Murray achieved recognition for his work when his photographs were published under the titles Photographic Views of Agra and Its Vicinity and Picturesque Views of the North Western Province of India in 1857 and 1859 respectively. These early photographs of India allowed those who had not traveled to the subcontinent to see and know India from the comfort of their own home.
India and the picturesque
The 1860s saw the growing dominance of commercial photography in India, as European photographers, following in the footsteps of earlier traveling artists, increasingly visited India to produce photographs for sale and publications. European artists first began to travel to India after the 1750s and disseminate visual information about the country’s landscapes, architecture, and peoples—alongside the expansion of European colonial powers in India. During the nineteenth century, European artists, both professional and amateur, journeyed to India in even greater numbers in search of picturesque scenery to be captured by the painter’s brush and, thereafter, the photographer’s camera.

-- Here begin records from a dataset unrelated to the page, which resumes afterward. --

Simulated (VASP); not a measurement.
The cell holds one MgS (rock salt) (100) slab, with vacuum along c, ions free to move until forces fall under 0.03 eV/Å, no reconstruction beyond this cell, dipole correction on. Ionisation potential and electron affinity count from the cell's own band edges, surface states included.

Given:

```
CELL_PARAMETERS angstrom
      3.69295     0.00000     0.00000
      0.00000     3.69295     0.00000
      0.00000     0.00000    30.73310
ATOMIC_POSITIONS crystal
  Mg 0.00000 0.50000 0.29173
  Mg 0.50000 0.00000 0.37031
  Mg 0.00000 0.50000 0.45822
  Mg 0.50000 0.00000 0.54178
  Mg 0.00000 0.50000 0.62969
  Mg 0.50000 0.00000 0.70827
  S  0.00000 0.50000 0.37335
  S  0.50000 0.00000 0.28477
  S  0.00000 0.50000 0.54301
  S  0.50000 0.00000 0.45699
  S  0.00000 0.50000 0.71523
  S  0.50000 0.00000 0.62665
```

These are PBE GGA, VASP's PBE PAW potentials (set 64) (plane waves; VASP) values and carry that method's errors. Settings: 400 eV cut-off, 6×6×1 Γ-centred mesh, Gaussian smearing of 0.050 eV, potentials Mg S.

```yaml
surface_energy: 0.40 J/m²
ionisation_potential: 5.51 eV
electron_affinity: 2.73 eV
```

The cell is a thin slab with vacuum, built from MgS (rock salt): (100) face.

Like earlier landscape painters, travel photographers from Britain held certain expectations of what they hoped to find in the regions to which they traveled and framed their views of the country through specific aesthetic principles known as the picturesque. Components of picturesque landscapes included a body of water, strategically placed foliage, a rustic bridge, evidence of human presence, and more broadly, a sense of sublime, awe-inspiring beauty. The picturesque was devised in the eighteenth century by English critics such as William Gilpin, whose guidebooks defined the manner in which nature should be visually represented.
These key features are present in the work of Samuel Bourne—one of the most important British commercial photographers working in nineteenth-century India who created hugely successful photographic studios in Shimla (1863), Calcutta (1867), and Bombay (1870) with his partner Charles Shepherd. An 1865 photograph showing Gangootri from one of Bourne’s three arduous treks to the Himalayas, for example, depicts a gently flowing river, a makeshift wooden bridge, and a stone temple or dwelling set against the backdrop of imposing mountainous terrain, underlying the photographer’s reliance on the aesthetic parameters of the picturesque.
Bourne’s widely disseminated picturesque photographs of India’s temples, mountain ranges, cityscapes, and landscapes played a vital role in shaping foreign perceptions of the subcontinent. Picturesque landscape views produced a simplified vision of India, seemingly untouched and in want of modern civilization. Within this aesthetic framework, Indians were reduced to mere aesthetic elements, devoid of agency and individuality. In the context of European colonialism, the picturesque aesthetic can, in this way, be read as an ideological tool mobilized to support colonial intervention.
An Indian photographer
European photographers or studios were not the only successful photographic enterprises in India; Indian photographers and local studios achieved considerable success as well, producing views of India that both intersected with and deviated from the aesthetic norms of European photography.
Of all Indian photographers, Lala Deen Dayal distinguished himself with an impressive photographic oeuvre, even more diverse than any European photographer or firm. Deen Dayal began his career in the mid 1870s, and, by 1884, had been appointed as the court photographer for the royal house of Hyderabad. By the end of the century, Deen Dayal had opened his own studios in cities such as Indore (mid 1870s), Secunderbad (1886), and Bombay (1896), and even a zenana (or women’s only) studio in Hyderabad, for women who observed purdah (the cultural practice of veiling and secluding women (1892). Over the course of his career, Deen Dayal moved freely between Anglo-Indian and princely Indian worlds, working for diverse patrons that ranged from colonial and state officials to royal houses and elite Indian families. For his royal patrons, Deen Dayal produced views that emphasized the regal splendor of princely India—such as his photo of Faluknuma Palace.
At the same time, to compete with European photographers and appeal to the tastes of Western audiences, Deen Dayal produced architectural and landscape views that conformed to the aesthetic standards of photography set by European photographers, as seen in Deen Dayal’s and Bourne’s photographs of the Taj Mahal.
Local photographic studios
By the turn of the twentieth century, professional, Indian-run local photography studios had been established in virtually every moderately-sized town in India. Gobindram & Oodeyram, a studio established in the late 1880s in the city of Jaipur, the former royal capital of the Kacchwaha kingdom (now the capital of the western Indian state of Rajasthan) is one such example. Given its location in Jaipur, the studio specialized in photographs of the city and its environs.
Several of these views and landmarks had already been captured by Bourne & Shepherd and Deen Dayal. For instance, the principal street of Jaipur (spelled Jeypore earlier) was photographed by Bourne & Shepherd in 1885, Deen Dayal in 1895, and Gobindram & Oodeyram in 1905, suggesting that a shared visual language had developed between British and Indian, local and pan-Indian photographers in nineteenth-century India.
Popular views of India would subsequently be collected within photo-albums by residents and visitors, used as references within official archeological surveys and architectural studies, and circulated in the format of prints and postcards across the globe.